An assumption often made is that our roads are paid for by gas taxes. The reality is that none of our residential and non-highway/interstate roads are covered at all by gas taxes…it’s soley property taxes. To make matters worse, when business opportunity erodes in an area, we typically raise taxes to continue maintenance which pushes business away and creates an undue burden on residents to fill in the void. The money we’d save by reclaiming portions of the streets for businesses and people would go far to helping our city’s balance sheet. Fewer potholes to fill while increased area business tax revenue would help cover the costs of pedestrian amenities like lighting, watering trees, et cetera.

  • The notion that a highway should somehow change when it reaches a small town is a concept lost on the engineering profession. The conventional approach is that the highway doesn't change to match the town, the town changes to match the highway. After two generations of this mindset we find ourselves not only with huge safety problems but we have gutted the tax base of our small towns and buried our DOT's in maintenance obligations.  The Rural Blog writes about one set of engineers that are starting to see things differently. Starting.

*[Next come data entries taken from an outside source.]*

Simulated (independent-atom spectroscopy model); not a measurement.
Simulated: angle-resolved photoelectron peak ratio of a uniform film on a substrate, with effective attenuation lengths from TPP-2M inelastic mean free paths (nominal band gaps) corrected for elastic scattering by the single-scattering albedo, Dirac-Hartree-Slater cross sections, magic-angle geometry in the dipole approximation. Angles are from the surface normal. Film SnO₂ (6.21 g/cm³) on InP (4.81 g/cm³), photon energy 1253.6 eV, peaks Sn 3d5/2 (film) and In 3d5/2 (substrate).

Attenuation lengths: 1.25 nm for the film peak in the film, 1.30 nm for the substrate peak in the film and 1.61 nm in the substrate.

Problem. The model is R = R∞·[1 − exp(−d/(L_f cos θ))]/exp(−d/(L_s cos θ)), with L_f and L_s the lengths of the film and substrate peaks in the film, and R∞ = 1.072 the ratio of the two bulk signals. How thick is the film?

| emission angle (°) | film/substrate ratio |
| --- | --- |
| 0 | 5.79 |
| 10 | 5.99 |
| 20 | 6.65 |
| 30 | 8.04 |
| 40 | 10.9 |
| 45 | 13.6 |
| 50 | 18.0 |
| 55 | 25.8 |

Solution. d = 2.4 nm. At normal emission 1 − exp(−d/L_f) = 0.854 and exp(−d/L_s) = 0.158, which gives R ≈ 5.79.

Those five lanes were reduced to three, with bike lanes added to either side of the road. Two years later, continuous sidewalks were added to allow pedestrians to move between downtown shops. Sycamore trees were planted to show cars this was a neighborhood, not merely the intersection of Highways 299 and 96. Traffic slowed further, which legally allowed the speed limit to be lowered to 35 miles per hour. Pedestrian crosswalks were drawn. A community downtown was created.

  • In the time I've been writing this blog, not only has Kaid Benfield become a friend and mentor, but his writing -- which I had not been exposed to before (my ignorance) -- has continued to inform and inspire me. His posting this week on "The Pursuit of Happiness" has added to my reading list and given me even more to think about.

“One of the great, but often unmentioned, causes of both happiness and misery is the quality of our environment:  the kind of walls, chairs, buildings and streets we’re surrounded by.

“And yet a concern for architecture and design is too often described as frivolous, even self-indulgent. The Architecture of Happiness starts from the idea that where we are heavily influences who we can be - and argues that it is architecture’s task to stand as an eloquent reminder of our full potential.

  • Another writer I admire is my Minnesota Iron Range friend and peer, Aaron Brown. This past week he wrote about his mixed emotions with the "progress" of tearing down his Depression-era school and replacing it with a modern facility. He beautifully captures the mixed emotions felt through so much of America.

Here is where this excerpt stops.